Monday, January 9, 2012

Music vs. Text, mp3s vs. eBooks

In November, I saw probably the best library talk ever by Eli Neuberger of Ann Arbor Library. He covered a lot of ground that I won't touch, but I wanted to think a little deeper about a format comparison that I've heard in several contexts. First, he showed an excellent graph that illuminated the rise and fall of each music format, from vinyl to digital (here's something similar, except animated). Then, the comparison goes eBooks :: books : mp3s :: vinyl. It's not always those specific terms, but the gist is that the lessons we've learned from format migrations in video (film reel > VHS > DVD) & music (vinyl > cassette > CD) apply to books (which, after all, started as cuneiform and have evolved to present day eBooks). While there's a lot to be learned from past format migrations, I don't think this analogy holds when we think about text content.

Active vs. Passive Consumption


Here's why: we consume text in a fundamentally different manner from music & video. When I watch a video, I don't wait until I've absorbed each frame before choosing to push forward to the next. Instead, the media washes over me, defining its own pacing. Books, on the other hand, require engagement. I necessarily dictate the speed of my own consumption; I develop an understanding & perhaps a visualization of the action, then proceed to the subsequent segment. Marshall McLuhan said everything I'm saying here in a more philosophical manner with his spectrum that ranges from "hot" to "cool" media, arguing that movies, for instance, enhance our visual sense so much that the audience need not participate to fill in the details.
But the difference between books & music/video isn't limited solely to consumption. We are proactive with texts in other ways, too. When I read a book, I underline notable passages, jot notes in the margin, skip back & forth to contrast sections with each other. I pause to look up a word in a dictionary, or an event/personage/concept in Wikipedia. A good book is more circular than linear*, it becomes a conversation, it connects with other objects. And I would argue that the biggest failure of eBooks lies precisely here: they don't facilitate easy annotation or nonlinear navigation...yet. They will eventually, though. The "pause to look up a word" action, for instance, is fertile ground for eBooks and there are already browser extensions that provide definitions without interrupting the surfing experience.

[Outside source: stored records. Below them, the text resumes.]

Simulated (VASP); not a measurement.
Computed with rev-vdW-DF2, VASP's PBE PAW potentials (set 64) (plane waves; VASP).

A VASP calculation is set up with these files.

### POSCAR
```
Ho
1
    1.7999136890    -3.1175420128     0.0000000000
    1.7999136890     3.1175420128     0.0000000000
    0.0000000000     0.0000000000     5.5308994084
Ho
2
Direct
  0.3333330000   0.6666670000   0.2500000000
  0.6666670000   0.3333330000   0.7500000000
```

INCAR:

I feel pretty qualified to talk about this. Why? Because I'm a librarian who hates paper. I cringe whenever someone hands me a printed email. I've tried to digitize as much of my life as possible. Yet I still read paper books. I'm not nostalgic, I don't love the smell, & it's not because it's a break from the screens that persistently mediate my life. It's because books are the best way to consume text right now, period.


*English major aside: my two favorite books are James Joyce's Ulysses & Deleuze & Guattari's A Thousand Plateaus, both of which are explicit about their circular/rhizomatic qualities (as opposed to linear/arboreal). Perhaps I'm wrong, but "plot writing" (as I think of it) is terribly boring. You don't read a book to find out what happens in the end, you read a book to get lost in the middle.